United States insurer Metlife agreed to sell its Taiwan unit to Chinatrust Financial for US$180 million, giving Chinatrust its long sought-after entry into the sector.
"The acquisition will be positive for Chinatrust in the longer term, as it can leverage its strong banking network into the insurance business," said Chen Tungli, a fund manager at Schroders in Taiwan.
"However, any effective synergy would not emerge until at least three years later," Chen said.
Chinatrust, Taiwan's top credit card issuer, said yesterday it would pay for the deal from its own funds and retain all the unit's staff.
The deal still needs regulatory approval which could slow its progress.
The sale would mark the latest exit by a foreign firm from Taiwan's US$52 billion insurance market after American International Group sealed a deal in January to sell its Nan Shan unit.

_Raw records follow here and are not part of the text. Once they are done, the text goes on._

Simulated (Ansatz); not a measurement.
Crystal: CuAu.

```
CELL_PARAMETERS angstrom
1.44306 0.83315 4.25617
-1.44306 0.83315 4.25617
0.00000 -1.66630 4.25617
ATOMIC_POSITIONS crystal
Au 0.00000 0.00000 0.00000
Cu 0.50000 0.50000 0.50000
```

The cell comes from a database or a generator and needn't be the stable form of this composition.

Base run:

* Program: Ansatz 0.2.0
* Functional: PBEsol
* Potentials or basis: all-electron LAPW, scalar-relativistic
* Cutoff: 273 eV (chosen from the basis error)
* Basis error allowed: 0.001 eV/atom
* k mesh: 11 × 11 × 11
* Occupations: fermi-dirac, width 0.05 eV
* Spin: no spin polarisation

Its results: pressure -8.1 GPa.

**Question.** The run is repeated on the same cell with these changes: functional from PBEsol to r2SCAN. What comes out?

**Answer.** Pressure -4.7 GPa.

An earlier US$112 million attempt by Metlife to sell its Taiwan unit was blocked in October by regulators concerned about the financial structure of would-be buyer Waterland Financial.
"A while ago, we realized the business would be substantially better if it's owned by a financial holding company," said Peter Smyth, Metlife's regional managing director Asia Pacific.
Metlife's Taiwan unit has about 600 employees, and some 307,000 policyholders, giving it a market share of less than 1 percent.
AIG's Nan Shan unit by comparison has 4 million policyholders, or one sixth of Taiwan's population.
JPMorgan advised Metlife, and Standard Chartered advised Chinatrust.
For Chinatrust, the deal marks the end of a lengthy search for an insurance unit to add to its stable, a search that had become something of a personal quest for President Daniel Wu. It was twice beaten in the bidding for the AIG unit.
The Metlife acquisition would complete Chinatrust's product lines which cover most financial services.